Barcelona was born in Hawaii in 1929, playing his first steady professional gig with Trummy Young while the latter lived in Hawaii from 1947-1952. When Barrett Deems elected to vacate the drum chair in the All-Stars in 1957, Young pulled Armstrong’s coat to Barcelona’s talents. Barcelona would remain an All-Star until Armstrong’s death in 1971.


Singer and dancer Velma Middleton, born in 1917, had been performing with Armstrong since 1942. Harkening back to the vaudeville stage, Middleton would perform straight ahead blues such as Handy’s “St. Louis Blues” as well as serving as a comic foil for Armstrong on such numbers as “Ko-Ko-Mo (I Love You So).” Note her shimmy and shake on this song as she spurs the All-Stars on, and her scat duet with Armstrong at the end of the song. She tragically passed away while on tour with Armstrong in Sierra Leone in 1961.


By the time of the All-Stars performance in Belgium that is captured on this DVD, they were a well-oiled machine, performing similar sets night after night. Both “Tiger Rag” and “St. Louis Blues” were from the first decade of recorded jazz, the former initially cut by the Original Dixieland Jazz Band, the latter by Bessie Smith. Originally recorded by Armstrong in 1931, “When It’s Sleepy Time Down South” had long served as his theme song, commonly being used to open his shows. “Basin Street Blues” also harkened back to the 1930s, being recorded by Armstrong in 1933 before becoming a hit for him in a re-recording in 1938. The gospel standard “When the Saints Go Marching In” had likewise been a hit for Armstrong in 1939. Performances of more recent recordings included “La Vie En Rose” (a minor hit in 1950), “(Back Home Again In) Indiana” which Armstrong had recorded in the fall of 1957 with the Oscar Peterson Trio, “C’Est Si Bon,” “Now You Has Jazz” (a hit in 1958) and “Mack The Knife,” a huge hit for Armstrong in 1956.

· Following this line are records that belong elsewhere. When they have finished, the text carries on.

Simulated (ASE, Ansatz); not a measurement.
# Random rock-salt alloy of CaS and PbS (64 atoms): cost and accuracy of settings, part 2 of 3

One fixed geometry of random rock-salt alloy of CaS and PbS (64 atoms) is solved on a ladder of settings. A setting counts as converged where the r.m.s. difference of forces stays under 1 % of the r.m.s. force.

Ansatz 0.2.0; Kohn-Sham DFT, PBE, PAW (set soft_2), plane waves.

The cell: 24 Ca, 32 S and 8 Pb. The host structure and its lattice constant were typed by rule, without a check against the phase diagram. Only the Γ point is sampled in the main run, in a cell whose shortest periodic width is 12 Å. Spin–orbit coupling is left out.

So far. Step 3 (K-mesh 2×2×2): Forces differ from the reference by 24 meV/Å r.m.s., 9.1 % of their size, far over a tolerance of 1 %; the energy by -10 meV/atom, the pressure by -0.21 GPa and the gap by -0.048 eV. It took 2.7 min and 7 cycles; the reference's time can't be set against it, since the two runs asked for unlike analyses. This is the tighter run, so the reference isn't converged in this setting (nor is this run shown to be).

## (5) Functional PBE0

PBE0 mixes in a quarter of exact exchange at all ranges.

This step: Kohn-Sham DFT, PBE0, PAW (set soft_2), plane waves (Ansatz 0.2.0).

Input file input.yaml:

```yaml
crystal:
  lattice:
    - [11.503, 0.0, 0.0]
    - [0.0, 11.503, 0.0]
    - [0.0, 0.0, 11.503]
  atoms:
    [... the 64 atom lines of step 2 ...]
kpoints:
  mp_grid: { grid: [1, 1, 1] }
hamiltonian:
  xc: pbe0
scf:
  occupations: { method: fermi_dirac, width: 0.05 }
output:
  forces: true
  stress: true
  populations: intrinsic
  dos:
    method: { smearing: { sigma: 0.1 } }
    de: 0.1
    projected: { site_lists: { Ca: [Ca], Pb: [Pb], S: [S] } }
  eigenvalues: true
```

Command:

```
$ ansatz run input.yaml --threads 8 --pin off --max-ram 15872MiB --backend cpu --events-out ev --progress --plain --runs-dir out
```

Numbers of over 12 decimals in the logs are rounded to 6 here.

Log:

Taken together, the All-Stars program captured on this DVD cuts a wide swath across four decades of American music, featuring material that embodies the spirit of early jazz, blues and pop. While musical highlights abound, the performance is held together by Armstrong’s ebullient personality. Coming of age as a professional musician at the dawn of jazz recording, musicians of Armstrong’s generation thought of themselves, first and foremost, as entertainers. Great art might occur in the process, but at the end of the day it was their ability to entertain that guaranteed them an audience and a living year after year. The roots of such entertainment for African American musicians of Armstrong’s generation were minstrelsy and vaudeville. To that end, Armstrong comes across as a larger-than-life character, clowning, grinning from ear to ear, rolling his eyes and mugging for the audience throughout the show. That meant shtick like Armstrong and Young’s parading at the end of “Tiger Rag,” the cornball humor of “Now You Has Jazz” and the constant guffawing and drawn out cries of “Ahh” heard at the end of tunes were an integral part of his show. While some contemporary critics accused Armstrong of being an Uncle Tom, they simply didn’t get it. This was a performance aesthetic from an earlier point in time, and Armstrong was a master.


His philosophy is perhaps best summed up in this quote from an interview he gave a few years after this performance: “I never tried to prove nothing, just always wanted to give a good show. My life has been my music, it’s always come first. But the music ain’t worth nothing if you can’t lay it on the public. The main thing is to live for that audience ’cause what you’re there for is to please the people.”

This may be the only complete performance by Louis Armstrong that exists on film. This rare treasure represents an important document of one of the most important jazz musicians ever. Sing it, or should I say swing it, Pops.